Each operation is dependent on the previous, but each channel of the values is independent of the last. Because of that, the shader compiler can boil this down into 4 independent sets of 4 multiplies and 3 adds. It can execute each of those in parallel (because that’s what GPUs do). Therefore, this will take no more than 4 cycles to complete (outside of any pipelining tricks and such).

While this works just as well for regular math in theory, because regular math is… well, regular math, the compiler has to do more work to optimize it as well as this. So you need to spend time getting the transform operation executed in exactly the form that the compiler will see and optimize. Compiles know what M*v means, and they’re good at optimizing that. Optimizing more arbitrary code is not as foolproof.

And let’s say you do get it perfectly correct. Let’s say you get the angle/axis + translation optimized perfectly, just like the matrix multiplication case. What do you save?

In many cases, nothing.

Doing a generalized angle/axis transformation is mathematically no different than doing a 3x3 matrix multiply against a 3D vector. You just don’t have that fourth component getting in there. So it’s 1 MUL and 2 MADs, but on 3D rather than 4D vectors. And you need one more opcode to do the addition for the transation, again on 3D coordinates. So it’s 1 MUL, 2 MADs, and one ADD, all 3D instead of 4D.

So, with each opcode, there is the chance to do something with that 4th component (that’s how shaders work on GPUs).

If you’re talking about NVIDIA hardware GeForce 8xxx or above, or ATI hardware of the new Southern Isles, then they can find something to do with the 4th component fairly often. They are really scalar hardware that can execute 4 separate opcodes on a single shader.

However, if you’re looking at any pre-Southern Isles ATI GPU, or any GeForce 7xxx or below, then you’re in trouble. These are vector hardware, so each component of each opcode pretty much has to be doing the same thing. So each operation is 4D, even if you don’t do anything with it. So unless you have some scalar operation somewhere later (that isn’t dependent on the result of this) which needs some MAD, MUL, or ADD work, that fourth component will go unused.

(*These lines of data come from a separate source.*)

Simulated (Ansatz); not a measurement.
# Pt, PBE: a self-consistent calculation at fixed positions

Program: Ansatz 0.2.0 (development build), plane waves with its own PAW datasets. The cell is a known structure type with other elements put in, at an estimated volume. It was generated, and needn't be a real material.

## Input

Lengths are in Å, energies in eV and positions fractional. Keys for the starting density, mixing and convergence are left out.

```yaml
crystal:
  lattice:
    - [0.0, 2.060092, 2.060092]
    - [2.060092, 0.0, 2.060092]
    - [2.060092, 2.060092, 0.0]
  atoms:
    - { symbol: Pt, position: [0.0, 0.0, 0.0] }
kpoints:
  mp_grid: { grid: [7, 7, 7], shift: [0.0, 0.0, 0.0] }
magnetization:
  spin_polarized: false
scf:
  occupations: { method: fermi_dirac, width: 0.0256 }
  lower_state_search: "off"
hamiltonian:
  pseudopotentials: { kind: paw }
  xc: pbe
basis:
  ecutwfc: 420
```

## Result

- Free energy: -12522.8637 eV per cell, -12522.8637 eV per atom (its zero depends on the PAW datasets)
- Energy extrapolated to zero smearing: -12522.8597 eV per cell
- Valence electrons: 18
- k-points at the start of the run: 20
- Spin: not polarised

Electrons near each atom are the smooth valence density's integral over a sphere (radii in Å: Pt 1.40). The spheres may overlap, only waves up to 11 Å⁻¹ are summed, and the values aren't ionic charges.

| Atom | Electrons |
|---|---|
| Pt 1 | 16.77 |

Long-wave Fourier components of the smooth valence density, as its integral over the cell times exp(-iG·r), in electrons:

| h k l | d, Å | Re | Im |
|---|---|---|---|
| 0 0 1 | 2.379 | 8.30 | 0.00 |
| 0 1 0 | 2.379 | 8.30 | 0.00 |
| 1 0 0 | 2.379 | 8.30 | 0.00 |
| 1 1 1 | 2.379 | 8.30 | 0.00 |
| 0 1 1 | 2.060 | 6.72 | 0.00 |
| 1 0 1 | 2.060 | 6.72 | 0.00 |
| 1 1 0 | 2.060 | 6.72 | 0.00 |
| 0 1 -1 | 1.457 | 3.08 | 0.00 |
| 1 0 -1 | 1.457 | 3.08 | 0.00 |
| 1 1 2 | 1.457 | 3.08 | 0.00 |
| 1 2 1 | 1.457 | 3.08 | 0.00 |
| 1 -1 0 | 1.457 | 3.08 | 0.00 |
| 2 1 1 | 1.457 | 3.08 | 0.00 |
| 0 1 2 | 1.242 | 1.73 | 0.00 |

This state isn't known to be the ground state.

In short: 3D math costs you just as much as 4D math on that hardware. Even on the scalar hardware, if you don’t have any scalar work (or maybe just some vector input-to-output copying), the compiler’s scheduler is going to have a hard time finding a way to put those extra 4 scalar opcodes to good use.

Can you make regular math transformations faster than matrix math? Yes. Particularly for simple 2D transforms. Should you do this in the general case? Absolutely not.

This, basically.

This is something that people have been doing for close on 20 years. It works. It works well. It’s been proven to work and work well. It’s the way graphics hardware works. So don’t sweat the details; one’s own hunch about things cannot stand up to close on 20 years experience and evidence of what actually works.

Also matrices have been used almost for two centuries (not decades!) to describe geometric transformations in mathematics, and basically nobody found anything better yet.

quaternions?

(Unit) quaternions can only represent rotations.

@Alfonse Reinheart

>> So before you start questioning whether people with Ph. D’s and 6–7 figure salaries can actually do their jobs, consider that you perhaps don’t know enough about the subject at hand.

I’m sorry, i never meant to question anyone! I’m just a noob and i wanted to understand the reason for the usage of matrices. Also, if i knew the subject enough, why would i be asking here? >> i couldn’t think how that could be possible

By posting that, all i meant was, I didn’t know how its done in hardware. It was a genuine question. I don’t know why it led you to think that i was offending anyone.
It was an excellent explanation though. Precisely what i was looking for. Thank you.